Tuesday, June 27, 2017

Kicking the Can Down the Road: On Not Raising the Minimum Wage



The county passed a minimum wage increase.

All the board of trustees in Brookfield and other communities had to do was nothing. Leave the issue alone and the ordinance passed – Brookfield workers would get a raise. Brookfield workers would get a much-needed raise. The state minimum has languished, and the increases are always reactive. They bring the standard of living up and then are eroded by inflation.


Can Kicked

Two trustees stood up for those on the bottom of the pay ladder: Ryan Evans and Nicole Gilhooley voted against opting out.

Trustees Edward Cote, Michael Garvey, David LeClere and Michelle Ryan voted to opt out.
Of these, Garvey lost my respect the most. He said that the moral or ethical argument was the least compelling – the fact that people who work full time should be able to live and survive. He has no heart. In addition, while he was giving his opinion, some in the crowd were reacting. He stopped his remarks and lectured from the stand like a father chiding his children. He forgot that he serves up there for and because of the voters. What power he does have is derived from our consent. But he openly mocked the will of the electorate when he further dismissed prior referenda that called for raising state minimums in a landslide. This is what you get when you have elections where you can win a seat with 2,000 votes in a town of 20,000.

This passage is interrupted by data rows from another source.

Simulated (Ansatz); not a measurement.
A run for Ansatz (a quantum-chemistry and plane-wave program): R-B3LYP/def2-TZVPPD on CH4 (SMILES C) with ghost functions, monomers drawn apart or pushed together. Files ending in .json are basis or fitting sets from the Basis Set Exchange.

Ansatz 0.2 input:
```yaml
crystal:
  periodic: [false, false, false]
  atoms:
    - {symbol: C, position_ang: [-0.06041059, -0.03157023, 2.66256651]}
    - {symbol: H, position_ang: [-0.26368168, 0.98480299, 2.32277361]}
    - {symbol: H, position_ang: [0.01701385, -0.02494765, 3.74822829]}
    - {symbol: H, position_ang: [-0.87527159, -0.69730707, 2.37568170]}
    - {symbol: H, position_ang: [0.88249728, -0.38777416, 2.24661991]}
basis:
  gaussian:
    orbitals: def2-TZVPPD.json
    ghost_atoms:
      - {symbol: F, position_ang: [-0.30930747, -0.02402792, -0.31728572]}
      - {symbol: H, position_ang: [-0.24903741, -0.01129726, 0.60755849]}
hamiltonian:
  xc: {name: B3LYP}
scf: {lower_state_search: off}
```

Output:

I understand that this was a hard decision to make and to all the Trustee’s credit they took a stand. No one who was in support of opting out in two public sessions stood up and said that workers of Brookfield should continue in poverty. All that was done behind the scenes with member of the Chamber of Commerce doing their leaning on the member of the board (some even members of both organizations who did not recuse themselves from the vote as some others in other municipalities in similar situations did).

Ultimately, this was not the best situation – laws like this should be decided at a higher governmental level and it was a cop out for the county to devolve this to the individual boards so that at the county level they could put this on their campaign materials but be shielded from the real decision. That said, the decision by the board was the wrong one. I hope the citizens of Brookfield remember it the next spring when the signs are again growing in the yards.